The more that the foundation is covered by the starter strip, the better the siding is going to protect the house against rain, snow, and anything else that nature throws at it.
Level it Out Carefully
Properly installed siding needs to be leveled. Not only will it function better if it’s all leveled out, but it will go on more easily as well. When you first get going with the project, snap a level chalk line all around the base of your home where the first run of siding will go. This is to help get your installation straight. Then throughout your project, take the time to level things out about once every five courses to keep things going properly.
Leave Space on the Ends
Vinyl siding has to be able to move just slightly after it’s installed. For that reason, it’s important to cut your end pieces so that you have a total of ¼” of extra space together on both ends of your siding runs. This is to help with expansion during the summer months, to keep your siding from buckling and having other nasty problems along the way.
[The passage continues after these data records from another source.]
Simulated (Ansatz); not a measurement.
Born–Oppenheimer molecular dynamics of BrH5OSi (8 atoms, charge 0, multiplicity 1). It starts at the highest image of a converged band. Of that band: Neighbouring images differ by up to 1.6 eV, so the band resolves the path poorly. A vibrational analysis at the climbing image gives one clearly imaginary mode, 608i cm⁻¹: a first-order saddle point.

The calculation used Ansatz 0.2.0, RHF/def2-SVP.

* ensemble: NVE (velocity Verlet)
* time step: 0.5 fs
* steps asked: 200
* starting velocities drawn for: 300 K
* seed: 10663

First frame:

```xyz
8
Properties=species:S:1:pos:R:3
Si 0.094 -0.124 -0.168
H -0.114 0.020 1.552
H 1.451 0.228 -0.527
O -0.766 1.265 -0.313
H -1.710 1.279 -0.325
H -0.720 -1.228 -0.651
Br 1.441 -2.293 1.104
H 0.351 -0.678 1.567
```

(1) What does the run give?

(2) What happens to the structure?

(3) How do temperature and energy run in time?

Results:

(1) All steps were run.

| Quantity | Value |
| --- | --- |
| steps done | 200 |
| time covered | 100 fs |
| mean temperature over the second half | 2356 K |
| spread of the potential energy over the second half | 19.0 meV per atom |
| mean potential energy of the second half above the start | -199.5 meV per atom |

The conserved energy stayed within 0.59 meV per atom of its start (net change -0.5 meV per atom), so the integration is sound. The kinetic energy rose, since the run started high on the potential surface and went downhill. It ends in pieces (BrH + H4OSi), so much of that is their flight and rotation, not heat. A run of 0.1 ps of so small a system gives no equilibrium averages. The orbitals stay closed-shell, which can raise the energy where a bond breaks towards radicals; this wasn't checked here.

Use a Vinyl Blade to Make the Cuts
Don’t try using a standard fine-toothed saw blade to cut your vinyl sections. Instead, rely on a specialty vinyl blade. The blade arranges the teeth backwards so that the cut is smoother. This cuts down on chipping and other issues during standard cutting and makes the project go much more effectively overall.
Lock Siding Down Loosely
It’s important that you don’t actually lock the siding tightly against the walls of the house. Instead, you should leave a gap between the head of the nails and the siding being locked down underneath them. This will allow the siding to move properly as it expands and contracts.
Lift and Nail
The last thing you want is for your siding to come apart after it has been installed. That’s why you should pull each piece up slightly as you are nailing it. As you go along, lift up the piece and then nail it into place. This helps to securely lock the pieces together and to create a sturdy bond between the sections of siding.
Choose the Proper Nails
Select galvanized roofing nails to hold the siding firmly in place and to stand up to weather properly after the siding is installed. Make sure that they’re are at least two inches in length, but use longer nails if the siding is going over top of rigid foam instead of right up against sheathing. Make sure that the nails are galvanized or the weather will corrode them much faster than it should and you’ll be left with siding falling off your home.
Flash Window Bottoms
Before you even get started with the siding installation, it’s important that you flash the bottom corners of each of the windows. To do this, you simply cut out a section of felt paper to fit right over the corner of the window and nail it in place with the roofing nails. Putting that small piece of roofing felt around each of the corners will help keep water from getting in behind the J-channels and rotting the framing around the windows. Instead, any water that gets behind the channels will roll down the flashing and then out on top of the existing siding—just make sure that the bottom of the flashing comes out over the run of siding just below it or it won’t work properly.
By keeping each of these tips in mind during your siding installation, you can improve the final results, cut your installation time down, and even improve the overall look of the finished product. The tips are simple, but important, and are key to getting the siding on properly.